Data Structure and Quality
There are about 25 gigabytes of data, released by the Washington State Liquor and Cannabis Board, including about 75 million entries in inventory logs and nearly 50 million transactions in retail sales. Presumably in part because of the size, the data is available to the public by request, but not directly on the LCB website. The data is released in 28 tables, without a codebook or a relational diagram. This simplified entity-relationship diagram displays roughly how some of the tables relate to each other.
Data Cleaning
The combination of the size of the files (the largest of which is 13 gigs, with many coming in at 1 to 4 gigs) plus the lack of clarity as to how they relate to each other has posed a challenge. For example, each table generally has its own variable called `id` and the `id` variable in the `inventory` table matches the `inventoryid` variable in other tables, however, other times these connections are not as clear. We have taken several steps to address this.
We have used samples of the data to test our theories about how to join different tables. Then we check certain variables to see if the results make logical sense.

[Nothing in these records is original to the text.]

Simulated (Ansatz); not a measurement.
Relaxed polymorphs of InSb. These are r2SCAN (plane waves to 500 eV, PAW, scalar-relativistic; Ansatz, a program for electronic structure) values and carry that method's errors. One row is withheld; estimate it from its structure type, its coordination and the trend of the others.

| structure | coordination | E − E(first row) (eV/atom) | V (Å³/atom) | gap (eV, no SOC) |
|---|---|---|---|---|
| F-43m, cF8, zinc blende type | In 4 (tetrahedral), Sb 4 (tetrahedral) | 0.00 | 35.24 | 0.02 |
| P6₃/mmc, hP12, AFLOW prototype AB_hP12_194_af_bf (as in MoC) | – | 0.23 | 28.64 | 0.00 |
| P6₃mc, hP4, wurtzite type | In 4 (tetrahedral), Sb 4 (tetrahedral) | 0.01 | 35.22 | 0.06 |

We have reached out to other researchers using the same dataset (and facing the same problems) to share their understanding of the variable names and connections, as well as to the LCB itself.
This has been an iterative process. As we learn more, we're then able to find other relationships between the data, that then also raise new questions. Also as our understanding grows, we often return back to our research and regulator contacts to see if our logic makes sense to them, and to try to understand our next steps.
Our files are available on github.
Data Quality
Complete
The data is complete in so far as it captures every legal transaction in the market. That said, it's possible that there is missingness if there is any product being diverted, lab tests being fudged, etc.
Coherent
Checking for coherency has been a way that we've been checking the accuracy of our joins as we work through these different tables trying to figure out how they relate to each other. Therefore, the data is generally coherent, because major deviations indicate something wrong with how we handled the data. However, there are occasionally some anomalies that don't make sense, for example, non-retail locations showing up in file of retail transactions. These tend to be minor (in this example, three instances out of 50 million transactions).
Correct
Similar to it's completeness, the data is largely correct, but it is not easy to know if there are intentional or unintentional errors. On the whole, given the volume of the number of records, the data seem to be generally correct.
The purpose of these data are to provide tracking and accountability of the system to the state regulatory system. The data is held accountable to all the business owners through the chain -- growers, processors, retailers, and testers.